The Power of the Crowd

While cleantech resonates with the ethos of many investors, companies in this innovative sector often require longer timeframes and higher capital costs to get to market. Crowdfunding provides one potential solution to this challenge by democratising access to finance, allowing companies to reach a wider pool of investors that can provide quicker and cheaper capital.

The UK is the world’s leading crowdfunding market, with London crowned as its global capital. The market has increased by a factor of 12 in the last 3 years (from £267 million in 2012 to £3.2 billion in 2015), with exceptional growth being experienced in equity crowdfunding (295 percent from 2014 to 2015) and donations (507 percent from 2014 to 2015)[1]. Additionally, the size of the UK market in 2015 is expected to be more than 5 times larger than the crowdfunding market volume projected for the rest of Europe[2].

Despite this incredible growth, the crowdfunding market is still in its infancy. In the UK, only 44 percent of SMEs were aware of alternative financing models and only 9 percent of them used crowdfunding to fundraise in 2014[3]. This is particularly true for the cleantech sector, which accounted for less than 6 percent of funding volumes globally in 2012, with a small percentage of this (only 5 percent) relating to equity funding[4].

This means that enormous potential remains for growth of crowdfunding for cleantech companies, and encouraging we are seeing small companies begin to seize that opportunity. From a recent Carbon Trust survey of around 200 cleantech ventures, only 2 percent had used crowdfunding to date, however 25 percent indicated their interest in seeking finance through a crowdfunding platform over the next 12 months. This nearly equates to the 33 percent considering raising funds from venture capital over the same period. We are not expecting crowdfunding to supplant venture capital or angel funding, but it does show that crowdfunding is a new and powerful funding tool, and it’s starting to make its mark.

There have been some successes. Cleantech crowdfunding has made headline news with E-Car Club (the UK's first entirely electric pay-per-use car club) being the first world equity crowdfunding exit: E-Car Club was sold to Europe Car[5] in 2015 offering more than three time returns for their Crowdcube investors.

Success in raising funds from “the crowd” relies on the ability to generate a positive buzz around an idea and being able to deliver on its potential. Cleantech ventures can harness the desire of the general public to invest in a sustainable and profitable future[6], and so are particularly suited to crowdfunding. Despite the inherent risks, as with any investment, there has never been a better time to use crowdfunding to start, or invest in, a cleantech business or project in the UK. 

[1] Pushing boundaries. The 2015 UK Alternative Finance Industry report. NESTA and Cambridge University.

[2] Alternative Finance report, E&Y and Cambridge University

[3] Understanding Alternative Finance. The UK Alternative Finance Industry report 2014. NESTA and Cambridge University.

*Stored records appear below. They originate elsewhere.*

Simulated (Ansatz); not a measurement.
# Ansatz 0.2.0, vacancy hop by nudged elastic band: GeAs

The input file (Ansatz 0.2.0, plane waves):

[4] The crowdfunding industry report. 2013. Massolution   


[6] When looking at the motivations for investing in crowdfunding, investors in debt–based securities indicated as “important” or “very important” factors the opportunity to back green/renewable energy products (92%) and to make a positive social impact (86%); and investors in equity crowdfunding indicated as “important” or “very important” the opportunity of doing social or environmental good (46%). Source: Understanding Alternative Finance. The UK Alternative Finance Industry report 2014.